The Skillet Lickers’ name is synonymous with string band music in Georgia. This band from Dacula is familar to Georgia historians and flok music fans across the world. Their recordings have sold millions and their style remains influential to the development of the country, folk, and bluegrass music. Today’s Skillet Lickers are carrying on a tradition of string band music going back four generations. Phil Tanner, and his son Russ, keep the Skillet Licker tradition going with the present day band. The Skillet Lickers’ repertoire includes breakdown songs like “Cumberland Gap” and “Hen Cackle”, comic folk songs “Three Nights Drunk” and “The Burglar Man”. They also rely on a variety of country and bluegrass standards showing how the original Skillet Lickers’ work has influenced more modern music. 

The band takes root in the 1920’s when a Dacula chicken farmer, Gid Tanner, was asked by Columbia Records to go to New York and record some of that “hillbilly music” on the market… and it sold, helping to lay the foundation for today’s country and bluegrass genres. Many musicians recorded with the Skillet Lickers, but it was Gid’s son, Gordon, who took the group to the peak of its sales. In 1934 the band was asked to record one last time in San Antonio, Texas fir RCA. Gordon, who was 17 at the time was asked to go along to do the driving. Once in session, he was placed in front of the mic as the lead fiddler. Thoe cuts, “Down Yonder” and “Back Up and Push” sold over a million copies. That same music was handed down to Gordon’s son Phil, and Phil’s son Russ, who along with the other band members, have their own heritage in the traditional music field and work at the music they love.
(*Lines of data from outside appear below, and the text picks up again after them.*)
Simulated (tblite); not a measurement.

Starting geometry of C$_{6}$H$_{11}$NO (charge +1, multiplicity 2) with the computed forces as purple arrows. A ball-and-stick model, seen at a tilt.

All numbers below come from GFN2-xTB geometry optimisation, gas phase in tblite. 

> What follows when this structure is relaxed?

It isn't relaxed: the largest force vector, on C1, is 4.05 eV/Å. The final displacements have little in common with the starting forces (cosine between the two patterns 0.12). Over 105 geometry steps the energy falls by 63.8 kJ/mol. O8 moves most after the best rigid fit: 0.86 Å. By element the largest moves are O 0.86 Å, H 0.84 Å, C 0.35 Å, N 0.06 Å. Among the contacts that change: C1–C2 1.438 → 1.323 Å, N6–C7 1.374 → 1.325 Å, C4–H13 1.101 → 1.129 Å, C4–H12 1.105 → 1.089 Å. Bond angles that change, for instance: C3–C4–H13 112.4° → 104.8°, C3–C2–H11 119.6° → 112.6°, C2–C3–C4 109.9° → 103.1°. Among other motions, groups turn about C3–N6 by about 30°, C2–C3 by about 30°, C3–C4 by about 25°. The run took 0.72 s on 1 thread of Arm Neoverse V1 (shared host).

The Skillet Lickers love their stories and their history, but most of all, they love the music. It is a fun music that anyone can enjoy. Unlike today’s commercial music that is created for money alone, the Skillet Lickers have one thing in mind for their music, just simple enjoyment. “We want the audience to enjoy the music as much as we have playing,” says Phil Tanner. And, whether you’re re-living a classic Skillet Licker recording or seeing a show in person, there’s no doubt that’s the case.